Traders Shift Expectations as Interest Rate Cut Anticipated for March FOMC Meeting
By John Nada·Feb 7, 2026·2 min read
Traders are increasingly expecting an interest rate cut at the March FOMC meeting, reflecting concerns over the hawkish stance of Fed nominee Kevin Warsh.
A significant shift in trader sentiment is underway, with 23% now expecting an interest rate cut at the upcoming March Federal Open Market Committee meeting. This change follows heightened concerns over a hawkish stance from Kevin Warsh, the nominee for Federal Reserve chair by US President Donald Trump.
According to data from the Chicago Mercantile Exchange (CME) Group, the number of traders anticipating a rate cut surged nearly 5% from the previous day, when only 18.4% were signaling such expectations. Those predicting a rate cut are looking for a 25 basis point reduction, with no investors forecasting a cut of 50 basis points or more.

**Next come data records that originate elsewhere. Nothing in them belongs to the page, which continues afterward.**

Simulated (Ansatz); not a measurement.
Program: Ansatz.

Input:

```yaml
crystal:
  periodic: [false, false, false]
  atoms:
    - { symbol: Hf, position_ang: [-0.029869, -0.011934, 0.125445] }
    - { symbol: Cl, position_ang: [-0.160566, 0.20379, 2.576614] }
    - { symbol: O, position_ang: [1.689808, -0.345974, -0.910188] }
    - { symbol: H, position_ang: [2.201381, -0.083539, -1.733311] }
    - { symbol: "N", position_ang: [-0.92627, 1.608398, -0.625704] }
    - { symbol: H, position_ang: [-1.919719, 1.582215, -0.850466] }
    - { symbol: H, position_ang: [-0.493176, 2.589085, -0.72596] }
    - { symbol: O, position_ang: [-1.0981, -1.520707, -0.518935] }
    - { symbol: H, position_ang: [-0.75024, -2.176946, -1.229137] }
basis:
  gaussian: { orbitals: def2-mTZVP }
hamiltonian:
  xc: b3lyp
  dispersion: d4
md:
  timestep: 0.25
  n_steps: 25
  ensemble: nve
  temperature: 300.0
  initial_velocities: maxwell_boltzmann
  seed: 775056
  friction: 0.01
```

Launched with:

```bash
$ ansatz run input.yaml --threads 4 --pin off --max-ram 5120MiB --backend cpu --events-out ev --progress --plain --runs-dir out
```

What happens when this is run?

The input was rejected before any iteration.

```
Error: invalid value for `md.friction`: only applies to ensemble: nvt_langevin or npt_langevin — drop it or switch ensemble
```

Warsh's nomination has rattled markets, as many view him as favoring higher interest rates for extended periods. Analyst Nic Puckrin noted that this perception has contributed to recent declines in precious metals. He pointed out that if Warsh implements policies aimed at reducing the central bank's balance sheet, it could lead to a tighter liquidity environment, which markets will need to adjust to.
Thomas Perfumo from Kraken commented that Warsh's nomination sends mixed signals regarding liquidity and credit in the US. Instead of the expected expansion, it may suggest stabilization, a reality that crypto investors need to consider carefully. Given the influence of interest rate policy on crypto assets, the implications could be significant, as easing liquidity conditions are often viewed as favorable for asset prices, while tighter conditions can have the opposite effect.
Investors are now digesting the potential impacts of Warsh's views on future Fed policy. As the market reacts to these developments, it becomes clear that the economic landscape is shifting, and traders must remain vigilant. This evolving situation underscores the critical link between monetary policy and the performance of crypto assets, highlighting the importance of staying informed about such developments.